Flash Fiction:Flash Read
(not copyrighted; if you want it, use it…even if you want to put your name on it)
Original fiction by David Biddle
Steve is out buying hotdogs, buns, carrots, more beer, and ice cream. It’s a long way to town and back. We’re all just letting gravity take its course sitting around the trailer house on his farm near the Hungry Mother Forest. Doolin is smoking a cigar and Powell Dodge has out a deck of cards.
“Can someone cut my hair?” Powell says, shuffling the cards. He has been asking that question since we were swimming in the afternoon. Lysen wanted to oblige so he and Lionheart go through both the little kitchen and the bathroom cabinet looking for something to cut Powell’s hair. All they find is a rusty razor blade and a meat cleaver.
“Shut the fuck up, Dodge.” I say. We’re all a bit drunk with our empty stomachs.
“I’m bored, man,” says Dodge looking at the cards.
“Someone turn on the radio,” I say.
Doolin with his stogie saunters over to the console next to the TV. His hand wants to go to the tube. I say, “Turn on the radio, please. There’s no reception out here for visuals.” Doolin’s hand waves at me behind his back then hovers over the radio while he tries to figure out the controls. Finally the radio comes on and it is someone reading from a book.

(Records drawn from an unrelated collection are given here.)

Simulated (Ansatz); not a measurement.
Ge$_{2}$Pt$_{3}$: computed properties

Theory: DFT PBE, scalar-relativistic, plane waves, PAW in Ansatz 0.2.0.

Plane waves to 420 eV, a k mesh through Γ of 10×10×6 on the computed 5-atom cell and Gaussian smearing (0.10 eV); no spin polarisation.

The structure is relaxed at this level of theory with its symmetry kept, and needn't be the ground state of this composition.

Earl enjoyed a drink as much as any man. He enjoyed women too. They went together. Three whiskeys, hang his gun up behind the bar, find a pretty little thing up the stairs and around the corner. He wasn’t particular, wasn’t Earl. They’d come in all shapes and sizes and colors. He liked the redheads most, but the drink kept him from being too particular. One thing he noticed was how they all had eyes spattered with cloudy diamonds when it was dark and he lay with them slow and steady.
I watch Powell. “How about we play poker?” I say. The room is a happy place all of a sudden. Doolin moves into the kitchen smiling. Lionheart standes to help him. Kevin McGlinnity burps. Lysen and Doolin open the fridge and bring out the last beers. My brother, Willy, sits across from Powell Dodge and tells him that his hair looks fine. Dodge seems grateful.
Shamanism is not a profession. It is a calling. It is the movement of a soul from that of luck and desire to the life of the coyote, alone with his soul.
“What the fuck is this?” Lionheart asks.
No one opens a mouth. Dodge deals the cards. We play with our beers, look at the cans, hoping and wishing. It’s hours since we came back from swimming.
Earl has finished up with a blond and is heading down the stairs for a last shot or two. He’s got a good ache to his danglers and a warm glow in his gut. He is beginning to wonder about settling down, thinks he needs to start testing each of the girls to see which is best, maybe go up sober so he isn’t fooled by them. That’s when he sees Sidewinder Fremont come in through the door looking mean and ready. Earl is at a loss. His gun belt is hanging on a hook at the bottom of the stairs.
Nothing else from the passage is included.